But lest we start feeling too exuberant about future prospects, I am reminded that not all sectors of the plastics industry are yet participating in the current stretch of above-average expansion. The data from certain segments of the packaging sector as well as the consumer products sector are still stuck in a trend of modest growth. One packaging executive recently lamented, “We are living in a 1 percent world.” My research indicates that the products included in this category include: caps and closures, tubs and containers, bottles for liquid food and household chemicals, and housewares.
Now modest growth is better than no growth, or even negative growth, but it is not enough to inspire greater confidence in the future. Processors in this situation are unlikely to hire additional workers or invest in new plants and equipment. They have been willing to replace worn-out or obsolescent capital stock with new, more efficient machines, and thus they are able to meet the small increases in demand through productivity gains. But many of them are still waiting to see firm evidence of a sustained rise in consumer demand before they invest more aggressively.

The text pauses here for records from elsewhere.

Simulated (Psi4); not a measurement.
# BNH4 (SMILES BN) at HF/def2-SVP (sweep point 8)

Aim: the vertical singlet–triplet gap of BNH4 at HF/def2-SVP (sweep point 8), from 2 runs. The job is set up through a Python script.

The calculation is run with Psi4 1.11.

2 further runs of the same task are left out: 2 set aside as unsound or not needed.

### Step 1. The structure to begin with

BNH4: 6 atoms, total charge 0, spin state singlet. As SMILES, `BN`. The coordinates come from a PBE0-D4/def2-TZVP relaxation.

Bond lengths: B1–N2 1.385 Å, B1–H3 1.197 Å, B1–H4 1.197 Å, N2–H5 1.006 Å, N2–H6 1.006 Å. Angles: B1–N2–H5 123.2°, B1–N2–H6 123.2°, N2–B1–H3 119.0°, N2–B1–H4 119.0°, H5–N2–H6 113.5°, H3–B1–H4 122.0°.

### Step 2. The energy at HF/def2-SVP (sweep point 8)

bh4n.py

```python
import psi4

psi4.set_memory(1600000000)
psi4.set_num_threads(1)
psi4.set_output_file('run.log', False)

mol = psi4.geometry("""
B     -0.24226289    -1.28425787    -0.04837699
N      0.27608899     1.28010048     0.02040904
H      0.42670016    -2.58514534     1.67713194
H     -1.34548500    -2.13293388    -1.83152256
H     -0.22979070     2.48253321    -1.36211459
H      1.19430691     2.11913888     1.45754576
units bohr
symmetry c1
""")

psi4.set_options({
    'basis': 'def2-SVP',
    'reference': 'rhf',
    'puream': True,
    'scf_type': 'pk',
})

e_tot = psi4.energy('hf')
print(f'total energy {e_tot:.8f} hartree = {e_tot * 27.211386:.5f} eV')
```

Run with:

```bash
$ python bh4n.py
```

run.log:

Compounding the problem of slow growth in the demand for these products has been the rise in the prices paid for plastic resins. Many of the products in this category are high-volume, low margin products, and therefore the price of materials represents a large portion of their total cost of production. The overall rate of inflation in the U.S. may be below the Fed’s target levels, but the price of resins has marched upward at a pretty good clip during the past few quarters.
Nevertheless, there are solid reasons for optimism starting to emerge. I will not pretend to have any special insight into the future price trends for plastics resins, but I do know that there are expectations of additional supply coming online in the near future. This should serve to keep the ceiling on future price increases, if not push prices lower.
I do have some experience predicting the direction of trends in consumer demand for plastic products, and the outlook for these trends is encouraging. As the chart above illustrates, the growth rate in the data measuring U.S. production of consumer products (excluding high-tech, motor vehicles and parts, and energy products) hit a cyclical low point just below the 1 percent-level in the first quarter of this year. The growth rate has gradually increased ever since. In the second quarter, output expanded by 2 percent when compared with the previous year.
Our forecast calls for this rate of expansion to be sustained through the end of this year, and the annual growth for 2014 will come in a little better than 2 percent. An increase of 2 percent may not seem all that fast, but it will represent the strongest rate of year-over-year growth in the production of this category of consumer products since 2005. And I believe that it is quite likely that the rate of growth will continue to accelerate through 2015.
Processors who supply these markets understand that they are slow, but steady by nature. Most of these types of consumer and packaging products are nondurable goods. Unlike durable goods such as autos and appliances, the bulk of the products that comprise the nondurable goods sector tend to be inexpensive to purchase and non-discretionary. Included on this list are things like food, health and beauty products, and household chemicals. Demand for these products does not accelerate very rapidly during economic recoveries, nor does it decline severely during recessions.
That is not to say that demand for these products is totally impervious to fluctuations in the economic cycle. The chart clearly shows that demand for these products will be strongest during periods that the economy is growing the fastest. And there was definitely a steep decline in the last recession. So as the pace of the current economic recovery gathers momentum demand for these products will be lifted.
An increase in consumer spending for nondurable goods will correlate with improving employment and household income data. We expect the gains in the number of jobs will accelerate in the coming months, especially in the construction sector. Rising employment data will eventually push up household incomes, and it will also spur consumer confidence. Many manufacturers of food, health and beauty, and housewares products will recognize this period of rising confidence and incomes as an opportune time to introduce new products to the market. All of this will translate into increased demand for packaging products as well as other types of consumer nondurables.
So for the rest of this year, our prediction for market conditions in these sectors is best described as a continuation of the slow, unspectacular gains that have characterized these markets for the past few years. But processors will soon start to see signs of accelerating growth in these sectors, if they are not already seeing them. The annual gain of 2 percent this year should rise to at least 3 percent in 2015.